By Annie Thompson , Associate Director, Land and Agricultural Economy

Annie Thompson, MCC

A woman in the Al Haouz province of Morocco holds up an inheritance act legally recognizing her ownership rights— along with the rights of her daughters and sons—to the parcel of farmland that would have been titled to her late husband.

For MCC’s mission of global poverty reduction to succeed, our investments must be inclusive and sustainable. MCC’s Morocco Land and Employability Compact put this important recognition into practice as part of MCC’s efforts to advance gender equality and expand the abilities of excluded groups to access, participate in, and benefit from our investments.

Land is one of the most important assets for people around the world. It’s the literal foundation on which families grow their food, build their homes, and undertake productive activities such as farming that contribute to household income.

Securing property rights for women is crucial for a country’s economic development. Studies have shown that when women have secure legal rights to land, they invest in their land to make it more productive, earn more income for their households, and are empowered as economic actors in their families and communities. Despite this evidence, many women around the world face barriers—whether legal, financial, cultural, or other—to accessing and owning land.

The MCC-Morocco Land and Employability Compact supported the Government of Morocco to privatize and title collective agricultural land and empower women as landowners.

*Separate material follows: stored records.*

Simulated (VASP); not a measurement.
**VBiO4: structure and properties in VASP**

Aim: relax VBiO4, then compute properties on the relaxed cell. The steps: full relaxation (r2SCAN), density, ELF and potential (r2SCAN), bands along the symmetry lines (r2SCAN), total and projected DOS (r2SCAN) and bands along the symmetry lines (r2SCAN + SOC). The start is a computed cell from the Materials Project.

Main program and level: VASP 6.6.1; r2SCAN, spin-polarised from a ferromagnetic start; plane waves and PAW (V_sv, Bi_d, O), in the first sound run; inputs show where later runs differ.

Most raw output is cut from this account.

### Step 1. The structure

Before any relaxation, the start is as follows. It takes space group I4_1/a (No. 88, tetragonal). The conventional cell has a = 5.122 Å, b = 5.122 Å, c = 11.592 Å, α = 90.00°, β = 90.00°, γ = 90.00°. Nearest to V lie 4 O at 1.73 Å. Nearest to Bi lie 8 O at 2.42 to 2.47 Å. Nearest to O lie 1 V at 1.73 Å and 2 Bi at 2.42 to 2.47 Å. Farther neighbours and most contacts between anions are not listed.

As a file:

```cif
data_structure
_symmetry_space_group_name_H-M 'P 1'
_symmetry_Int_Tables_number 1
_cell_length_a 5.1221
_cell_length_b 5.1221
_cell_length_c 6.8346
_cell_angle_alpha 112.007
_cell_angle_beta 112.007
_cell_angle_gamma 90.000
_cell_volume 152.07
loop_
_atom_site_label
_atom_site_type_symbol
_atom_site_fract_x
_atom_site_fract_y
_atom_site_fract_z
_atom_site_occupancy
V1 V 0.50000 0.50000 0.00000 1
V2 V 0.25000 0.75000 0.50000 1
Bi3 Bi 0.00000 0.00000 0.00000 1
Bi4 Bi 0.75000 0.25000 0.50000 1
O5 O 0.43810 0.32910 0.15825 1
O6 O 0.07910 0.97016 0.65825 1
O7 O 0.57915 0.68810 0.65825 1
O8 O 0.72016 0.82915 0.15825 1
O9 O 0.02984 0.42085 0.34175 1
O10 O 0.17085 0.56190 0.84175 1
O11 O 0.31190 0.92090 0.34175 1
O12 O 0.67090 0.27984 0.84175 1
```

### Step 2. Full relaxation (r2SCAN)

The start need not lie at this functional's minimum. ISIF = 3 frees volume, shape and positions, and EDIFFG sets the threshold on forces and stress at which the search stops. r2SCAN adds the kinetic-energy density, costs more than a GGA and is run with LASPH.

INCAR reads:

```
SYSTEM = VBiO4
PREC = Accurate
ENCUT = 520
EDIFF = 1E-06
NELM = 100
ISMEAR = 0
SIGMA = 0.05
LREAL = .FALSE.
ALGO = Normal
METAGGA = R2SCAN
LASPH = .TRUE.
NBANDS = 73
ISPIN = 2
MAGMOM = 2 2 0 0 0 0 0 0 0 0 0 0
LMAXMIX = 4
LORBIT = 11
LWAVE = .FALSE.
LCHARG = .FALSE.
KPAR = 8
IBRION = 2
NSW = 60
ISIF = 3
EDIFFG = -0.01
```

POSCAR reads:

Transitioning from collective land to private land

Land rights for women in Morocco faced particular challenges. A large share of the country’s agricultural land is classified as collective land, which is land owned by the state but belonging to designated ethnic communities. This type of land has historically been managed according to the customary practices of each collective.

Almost 60 years ago, as a policy tool intended to stimulate rural development, the Moroccan government established a procedure to formalize individual ownership of collective land located within irrigated areas, so farmers would have the legal security they needed to invest in land that they farmed—ultimately helping to increase Morocco’s domestic agricultural production.

In the decades prior to MCC’s investment, the government had already taken steps in the privatization and land titling process, including establishing official lists of rights holders within each collective. However, the procedure faced challenges and had never been fully implemented.

Additionally, the original 60-year-old policy included a provision—meant to avoid farm fragmentation—that called for a single heir to be designated in the event that the original rights holder passes away. For decades, families had difficulties agreeing on a single heir, and customary practices of the collectives meant that women were often deprived of inheritance, since they were unlikely to be designated as sole heir over male relatives.

Solidifying Legal Protections for Women’s Land Inheritance

The Moroccan government requested MCC’s support to improve the existing procedure and find ways to make it faster and more inclusive. In response, MCC and Moroccan partners developed a first-ever pilot program covering 56,000 hectares (more than 138,000 acres) to produce a model for land privatization and titling that could be scaled up to other collective, irrigated lands around the country.

MCC’s investment created a political space for dialogue that in 2019, resulted in the Government of Morocco passing legislation to eliminate the single-heir provision. This change brought inheritance rules for the privatization process into alignment with Morocco’s 2004 Family Code by applying Islamic Inheritance Law, which divides the estate among all legal heirs, including wives, daughters, and mothers. This does not guarantee an equal distribution of an asset—a female heir can receive half of what a male heir does—but it does provide legal protection for women to inherit land, rather than leaving inheritance procedures open to customary practices that can be more discriminatory.

Now, more women are guaranteed to benefit in the land titling process as heirs of deceased rights holders.

Annie Thompson, MCC

Women attend a session to promote community awareness of reforms changing land inheritance laws.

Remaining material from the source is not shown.